Thursday, January 12, 2006

A Grimm Take on Sago

Fred Grimm, in The Miami Herald, on the tardy realization that he and other journalists were unwitting parrots for mining companies, like International Coal, who insist that making mines safer will make energy more expensive for all of us. Grimm's recognition here--for which he should be credited--is compromised a bit, however, by his reluctance to ask us or himself if the original version of the Sago story--"this is the tragic price we pay for cheap energy"--is really (really) one with which we're willing to live. At first, I didn't even know he was serious about this.

Those first press dispatches out of Sago carried a sense of inevitability. As if, given the inherent dangers of coal mining, we must be willing to accept the occasional disaster.

Twelve miners were offered up to the outside world like a bill come due.

Miners readily talked about the risk they assume when they go underground. Others noted the region's long, brutal history of mine tragedies, from 3,242 miners dying on the job in 1907 to 22 losses in 2005.
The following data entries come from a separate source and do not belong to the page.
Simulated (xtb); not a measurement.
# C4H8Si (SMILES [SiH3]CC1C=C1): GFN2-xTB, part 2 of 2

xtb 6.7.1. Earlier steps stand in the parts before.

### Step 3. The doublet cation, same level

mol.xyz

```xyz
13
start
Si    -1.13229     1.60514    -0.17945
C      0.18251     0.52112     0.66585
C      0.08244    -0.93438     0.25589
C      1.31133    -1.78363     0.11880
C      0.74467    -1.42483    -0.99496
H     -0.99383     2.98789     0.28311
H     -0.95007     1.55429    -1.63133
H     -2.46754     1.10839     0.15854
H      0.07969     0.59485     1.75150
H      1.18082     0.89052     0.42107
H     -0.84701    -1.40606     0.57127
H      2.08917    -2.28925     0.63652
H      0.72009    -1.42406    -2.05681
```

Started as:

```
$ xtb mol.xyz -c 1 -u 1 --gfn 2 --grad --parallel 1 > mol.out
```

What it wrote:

A theme developed: Coal mining deaths are an unavoidable byproduct of our need for cheap energy.

The federal Mine Safety and Health Administration's website encouraged this notion that bad things happen to good mines, citing an ``aggressive inspection and enforcement record at Sago Mine.''

GULLIBLE MEDIA

Hey, most of us in the press bought into it. And the company's possible culpability was overshadowed in those first few days because of the operator's stunning public relations error: telling the miners' families that 12 men had survived down in that hole, then waiting three hours to fix the mistake.

Besides, it would have been difficult hanging responsibility for the mine explosion on the new owners of Sago Mine Number One.

New York billionaire Wilbur Ross and his International Coal Operators took it over only on Nov. 18. Company officials kept telling reporters last week that while the mine had suffered safety problems in the past, the new ownership had been working hard to turn things around.

Actually, Ross had been buying stock in the Anker Coal Group since 1999. The Charleston Gazette sifted through state records and discovered that Ross had gained controlling interest in Anker, with 47 percent of the stock, in 2001. The Gazette reported that state records reveal that the so-called change of ownership in November did not bring new management to the coal mine.

Then, on Tuesday, MSHA released mine inspection records that indicate that the inevitability of a disaster may have been nudged along considerably by conditions at Sago.

The worker injury rate at the mine was three times the national average. In the last seven months, the Sago mine suffered 14 major roof falls.